FIL and VANOC officials announced the men would begin racing from the lower women's start and that the wall where Kumaritashvili crashed after flying off the track at a speed of close to 144 kilometres per hour would be raised. The ice profile was also altered so the athletes and their sleds would be pushed to the middle of the track.There's no admission of wrong-doing here... but with a dead athlete, I guess they have to pump the brakes.
"In terms of track access, we lived up to (FIL) observations and surpassed them. We offered additional training for smaller nations on Jan. 1," he said. "The number of runs was agreed upon by the National federations. From a safety perspective, we felt confident we got the right number of runs for the teams."So, raise the wall in this one corner? That sounds like a good idea.

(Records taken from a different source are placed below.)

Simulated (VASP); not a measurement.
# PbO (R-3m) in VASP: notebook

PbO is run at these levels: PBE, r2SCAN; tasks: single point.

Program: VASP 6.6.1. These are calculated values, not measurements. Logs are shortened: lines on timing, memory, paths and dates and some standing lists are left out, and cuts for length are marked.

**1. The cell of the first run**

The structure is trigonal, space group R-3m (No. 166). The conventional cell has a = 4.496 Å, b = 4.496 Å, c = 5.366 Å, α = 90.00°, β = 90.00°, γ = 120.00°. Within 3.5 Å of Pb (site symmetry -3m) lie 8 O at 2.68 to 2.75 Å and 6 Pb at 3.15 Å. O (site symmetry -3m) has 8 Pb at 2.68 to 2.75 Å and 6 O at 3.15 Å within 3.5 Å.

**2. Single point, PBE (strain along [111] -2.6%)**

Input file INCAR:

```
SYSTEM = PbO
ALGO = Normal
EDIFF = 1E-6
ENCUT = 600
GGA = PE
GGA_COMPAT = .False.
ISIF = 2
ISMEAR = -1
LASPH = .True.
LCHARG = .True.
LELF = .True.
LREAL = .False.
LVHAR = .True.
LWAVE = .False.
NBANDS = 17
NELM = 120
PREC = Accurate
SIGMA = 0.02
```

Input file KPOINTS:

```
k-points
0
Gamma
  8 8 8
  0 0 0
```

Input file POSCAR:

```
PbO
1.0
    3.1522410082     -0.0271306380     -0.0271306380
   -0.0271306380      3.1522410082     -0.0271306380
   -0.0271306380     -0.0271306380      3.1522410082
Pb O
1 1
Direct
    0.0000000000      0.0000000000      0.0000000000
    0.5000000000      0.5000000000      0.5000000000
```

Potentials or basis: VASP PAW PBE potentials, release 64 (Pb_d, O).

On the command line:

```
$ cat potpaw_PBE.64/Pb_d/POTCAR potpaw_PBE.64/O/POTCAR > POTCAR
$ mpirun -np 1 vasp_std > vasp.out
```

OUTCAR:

Two months ago, FIL officials said future sliding tracks should limit speeds to 137 kmh. Whistler has been sending athletes down its icy pitch at a speed of 155 kmh. Romstad said there have been 5,000 runs held here over the last two years and the "crash ratio" remains low at 3 per cent
But... on the day the event opens... they're gonna alter the profile of the track everybody has been practising on? That sounds like a potential safety hazard.
Two final observations here.
There's a woman's starting line? Isn't that sexist & condescending?
Two... would it have really mattered if Nodar Kumaritashvili had been going 137 kph instead of 144?
Call me wacky... but I'm gonna go with no.